Seven Reasons Why I Will Survive the (Next) Apocalypse

Congratulations, fellow survivors! We made it through the latest apocalypse. I can’t say I’m all that surprised, of course; according to Wikipedia, I’ve endured no less than 40 apocalypses (apocalypsi?) since the day I was born. Now, I’m always skeptical when I hear whispers of yet another end-of-the-world scenario, but all that Mayan nonsense must have gotten to my subconscious lately, because I had the following Unreality-esque dream last week:

In my dream, the world was coming to an end due to some vague, meteor-based catastrophe, and the government was shuttling citizens out to space before the Earth was destroyed. (The escape pods looked sort of like futuristic fireflies as they jettisoned off in the background.) I was supposed to be on one of those shuttles, but stayed behind with my friends and family instead. Then I saw the meteor land far in the distance, and the mushroom cloud slowly rising up to meet us. The end was coming, and there was nothing left to do but watch as everything around me was enveloped by a warm, peaceful, otherworldly glow…

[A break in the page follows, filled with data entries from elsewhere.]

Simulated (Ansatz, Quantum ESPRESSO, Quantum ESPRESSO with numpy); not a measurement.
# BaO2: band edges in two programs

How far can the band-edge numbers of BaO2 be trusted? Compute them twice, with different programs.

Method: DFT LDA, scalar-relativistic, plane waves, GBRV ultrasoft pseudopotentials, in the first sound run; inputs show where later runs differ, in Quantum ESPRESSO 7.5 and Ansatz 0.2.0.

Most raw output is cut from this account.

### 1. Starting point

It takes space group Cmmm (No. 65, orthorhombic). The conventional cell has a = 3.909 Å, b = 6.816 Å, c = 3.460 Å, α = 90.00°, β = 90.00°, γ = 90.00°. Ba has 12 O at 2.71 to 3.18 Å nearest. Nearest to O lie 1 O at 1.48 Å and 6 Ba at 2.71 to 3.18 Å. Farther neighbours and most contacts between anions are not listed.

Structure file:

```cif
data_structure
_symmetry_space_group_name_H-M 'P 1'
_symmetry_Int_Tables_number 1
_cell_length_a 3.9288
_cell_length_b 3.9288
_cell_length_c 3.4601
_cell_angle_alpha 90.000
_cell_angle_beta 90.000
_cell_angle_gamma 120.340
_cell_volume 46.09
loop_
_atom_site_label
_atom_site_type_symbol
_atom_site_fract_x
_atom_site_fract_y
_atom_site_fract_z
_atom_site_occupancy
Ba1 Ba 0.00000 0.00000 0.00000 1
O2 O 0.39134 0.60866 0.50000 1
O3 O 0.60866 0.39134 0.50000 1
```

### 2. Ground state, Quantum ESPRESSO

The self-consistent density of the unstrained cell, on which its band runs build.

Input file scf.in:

Thankfully, I awoke without having peed on anything. The dream was visceral enough (if a bit morbid), so I attempted to make some sense of it. Then I remembered a few very specific scenes from a few very specific movies I’d recently watched:

Hmm, those escape pods sure looked a lot like the ones from Titan, AE (0:15 to 0:30)…


And what was I saying about cosmic collisions? Melancholia had one of those…


Oh, and that warm glow I mentioned? It sort of looked like this one from Sunshine (1:20 to 2:20)…


So yeah, these scenes might be responsible for some of that visceral imagery. And I’m no psychiatrist, but I’m pretty sure my brain somehow crammed plot points from all three movies into one semi-coherent narrative. It’s no Breaking Bad finale, but still.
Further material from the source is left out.